Going to Print with Jonathan Dyck
We’re so excited to share…
…that Shelterbelts by Jonathan Dyck has been sent to print. This exciting new graphic novel is already receiving rave reviews, including a starred review from Publishers Weekly.
“Dyck wows with his ability to convey unmistakable emotions and personalities in lightly detailed character drawings. Flashbacks nestled inside outer panels create an unusual, but rewarding, swerve within rigid panel layouts. Fans of Craig Thompson’s Blankets will welcome this nuanced portrait of faith and community.” —Publishers Weekly
4 Questions with Jonathan Dyck
1. I recently read Magdalene Redekop’s book Making Believe. In it she postulates that we are living through a Mennonite Renaissance in writing and art. She cites many Mennonite writers (Miriam Toews, Rudy Wiebe) but also painters and musicians etc. Do you feel Shelterbelts is part of this Mennonite Renaissance? That it is the first Mennonite graphic novel?
I’m not sure that’s for me to say. Is this the first Mennonite graphic novel? I wouldn’t be surprised if there were other precedents. With Shelterbelts, I wanted to focus on a particular time and place that was familiar to me, and comics were the most natural way for me to do that. There’s a lot of incredible work being made right now that engages with Mennonite identity, but that’s been the case as long as I can remember. Writers like Rudy Wiebe seemed to belong to my parent’s generation and I only started to get interested in his work in my late 20s. Miriam Toews, on the other hand, has always been popular among my friends, and her books have felt like rites of passage.
More recently, I’ve really enjoyed the work of writers like Casey Plett and Sarah Ens, and artists like Kandis Friesen and Meg Harder. Mennonites aren’t a homogenous group and I’m not even sure what it takes for something to count as Mennonite writing or art, but certainly I’m not the first to ask many of the questions that emerge in Shelterbelts.
2. Speaking of writers, you have cited the classic American book Winesburg, Ohio by Sherwood Anderson as an influence on Shelterbelts. They are certainly both books written as linked short stories that describe characters in a small rural town. Is there more to it than that? Are there other literary influences?

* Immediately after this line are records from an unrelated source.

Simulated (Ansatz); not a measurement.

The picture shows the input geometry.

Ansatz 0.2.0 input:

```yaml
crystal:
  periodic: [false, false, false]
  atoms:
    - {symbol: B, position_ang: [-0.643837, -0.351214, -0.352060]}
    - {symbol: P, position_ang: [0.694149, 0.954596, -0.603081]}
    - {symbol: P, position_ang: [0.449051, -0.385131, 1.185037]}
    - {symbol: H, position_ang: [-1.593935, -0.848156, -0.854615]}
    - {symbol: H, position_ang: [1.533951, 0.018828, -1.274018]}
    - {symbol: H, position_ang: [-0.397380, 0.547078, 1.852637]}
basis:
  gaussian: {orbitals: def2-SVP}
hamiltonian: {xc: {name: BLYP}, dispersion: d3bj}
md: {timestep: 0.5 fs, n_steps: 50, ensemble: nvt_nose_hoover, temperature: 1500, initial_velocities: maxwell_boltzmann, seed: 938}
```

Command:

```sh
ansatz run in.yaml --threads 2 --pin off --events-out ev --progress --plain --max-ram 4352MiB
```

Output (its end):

Winesburg, Ohio was the first linked short story collection I’d ever read. I was attracted to the form and to its focus on individual characters as “grotesques,” which seemed to lend itself to comics. When I began drawing and self-publishing these stories serially, Anderson’s model fit well with that. But I think the format also helps to reinforce some of the aspects of rural life I wanted to represent: the isolation experienced by particular characters, the variety of ways they attempt (and, at times, fail) to overcome it. Tommy Orange’s novel There There and Eleanor Davis’s graphic novel The Hard Tomorrow, also had a great impact on me as I was working on these stories.
3. Shelterbelts is a book about finding faith but also a book about exploring humanity in all its guises. What is your definition of faith?
In some religious contexts, faith can mean something very prescriptive, but I tend to think about it more broadly, as a response to one’s circumstances, rather than a possession — something that can be lost or found. Faith can be intensely personal but I also find it helpful to think about it as a practice or an orientation.
It’s there in different forms of religious devotion but also in one’s political commitments, in the refusal to accept things as they are and remain open to alternate possibilities.
4. Can you explain the title?
Shelterbelts takes its name from the lines of trees that act as windbreaks for farmer’s fields in southern Manitoba. These tree lines suggest and signify many things at once: on the practical side, they are a source of shelter from the wind, helping with climate control and managing precipitation, thus making life easier for those living around them; at the same time, their grid-like presence on the land is a direct result of settler-colonial interests, a way of enabling and mitigating large-scale changes to the surrounding environment brought about by the agricultural practices of Mennonite Settlers: the destruction of the tall grass prairie and the erasure of ways of life once supported by the mixed prairie ecosystem. I’ve imagined each story in this series as a kind of shelterbelt.
5. There are a variety of characters in the book — Métis, LGBTQ folks, and religious conservatives, to name a few. Why did you include them in a book largely focused on Mennonites?
These stories began to take shape when I turned to my own experiences as source material. Each story feels intimate in some way. When I first began working on the series, the characters felt like my characters — projections of an author trying to represent different perspectives. But in later drafts and continuations of character threads, I realized they were becoming more autonomous and I wanted to do right by them. It’s cliché to say this, but they did really take on lives of their own. Many of the characters in Shelterbelts are Mennonite in some way — whether in terms of faith, background or self-understanding — but they’re all other things too. Each one of the main characters is confronting or beginning to see the limitations of their own individual perspectives and the constraints of their environment. I’m interested in how Mennonite identity continues to operate: what it reveals, what it excludes or obscures, particularly in Southern Manitoba, where Mennonites from Russia settled as an ethnic group, during a time of treaty making and treaty breaking with the Métis and First Nations in what used to be called the North West. Among Mennonites on the prairies, these histories aren’t always acknowledged but they are very present.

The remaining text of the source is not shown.